Bells and whistles can be a problem when visualizing data. Edward Tufte, the grandfather of modern data viz, entreated us to remove any non-data ink. The idea is to focus on what matters — the story the data is telling us — without any unnecessary distractions.
Making visualizations look three-dimensional is almost always a distraction and a distortion. To make something look 3D, you have to use a technique called “foreshortening” which means that parts that are supposed to be perceived as closer in space are larger (see red slice of the pie in the image below), and parts that are supposed to be perceived as farther away are smaller (see green and blue slices). The angles represented on the 2D chart on the left, as you can see, are distorted on the 3D chart on the right, making it more difficult to judge the relative size of the slices.

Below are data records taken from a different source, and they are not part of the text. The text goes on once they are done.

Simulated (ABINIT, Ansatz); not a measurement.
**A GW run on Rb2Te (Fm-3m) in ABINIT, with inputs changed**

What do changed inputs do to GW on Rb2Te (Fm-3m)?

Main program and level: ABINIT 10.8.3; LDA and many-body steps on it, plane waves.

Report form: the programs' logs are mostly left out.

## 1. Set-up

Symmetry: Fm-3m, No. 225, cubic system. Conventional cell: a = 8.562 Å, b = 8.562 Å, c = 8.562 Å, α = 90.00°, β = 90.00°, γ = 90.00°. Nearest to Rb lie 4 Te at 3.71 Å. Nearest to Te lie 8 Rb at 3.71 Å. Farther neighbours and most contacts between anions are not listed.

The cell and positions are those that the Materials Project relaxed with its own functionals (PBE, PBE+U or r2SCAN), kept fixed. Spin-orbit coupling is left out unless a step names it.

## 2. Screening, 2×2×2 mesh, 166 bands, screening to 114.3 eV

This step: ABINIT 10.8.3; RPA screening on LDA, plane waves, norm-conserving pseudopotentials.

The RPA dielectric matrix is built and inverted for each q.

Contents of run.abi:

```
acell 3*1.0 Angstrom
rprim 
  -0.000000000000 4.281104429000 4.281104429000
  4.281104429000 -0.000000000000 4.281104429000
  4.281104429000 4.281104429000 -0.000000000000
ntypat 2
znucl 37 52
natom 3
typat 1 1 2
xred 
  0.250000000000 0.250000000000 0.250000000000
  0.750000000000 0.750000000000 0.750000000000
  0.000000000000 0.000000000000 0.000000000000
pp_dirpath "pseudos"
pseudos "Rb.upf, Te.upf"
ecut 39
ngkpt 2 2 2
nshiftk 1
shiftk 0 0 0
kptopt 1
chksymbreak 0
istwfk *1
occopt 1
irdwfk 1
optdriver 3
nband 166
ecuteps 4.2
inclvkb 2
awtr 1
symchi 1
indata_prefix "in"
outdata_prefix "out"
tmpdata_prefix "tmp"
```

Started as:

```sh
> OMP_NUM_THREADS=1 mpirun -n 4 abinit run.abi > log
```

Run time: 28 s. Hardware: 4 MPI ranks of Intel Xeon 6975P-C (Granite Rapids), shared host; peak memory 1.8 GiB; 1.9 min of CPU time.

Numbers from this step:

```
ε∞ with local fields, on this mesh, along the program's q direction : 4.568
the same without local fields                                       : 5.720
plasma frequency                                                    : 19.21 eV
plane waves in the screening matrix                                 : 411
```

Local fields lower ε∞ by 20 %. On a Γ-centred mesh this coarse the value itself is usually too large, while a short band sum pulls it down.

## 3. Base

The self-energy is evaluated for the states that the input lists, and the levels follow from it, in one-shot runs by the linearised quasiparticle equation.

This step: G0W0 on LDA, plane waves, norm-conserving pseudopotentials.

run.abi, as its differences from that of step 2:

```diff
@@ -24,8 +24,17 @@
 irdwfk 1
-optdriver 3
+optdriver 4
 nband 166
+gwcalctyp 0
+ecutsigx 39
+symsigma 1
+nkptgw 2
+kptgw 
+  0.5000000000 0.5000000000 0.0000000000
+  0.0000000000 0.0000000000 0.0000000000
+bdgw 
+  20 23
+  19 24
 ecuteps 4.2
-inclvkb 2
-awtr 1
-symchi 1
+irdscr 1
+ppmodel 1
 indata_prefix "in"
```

Another way of creating the illusion of three dimensions is to obscure some objects with others to make it appear that one object is in front of another. But, of course, this is a problem for accurate assessment in a data viz. For example, in the 3D bar chart below, the green bars for "C" are barely visible whereas the flat image shows the green bars clearly.
Is it ever a good idea to make data visualizations look 3D? Yes, but rarely. The rule is simple. Only use 3D visualizations for 3D spatial data such as a diagram showing airflow over a spacecraft. Otherwise keep it flat.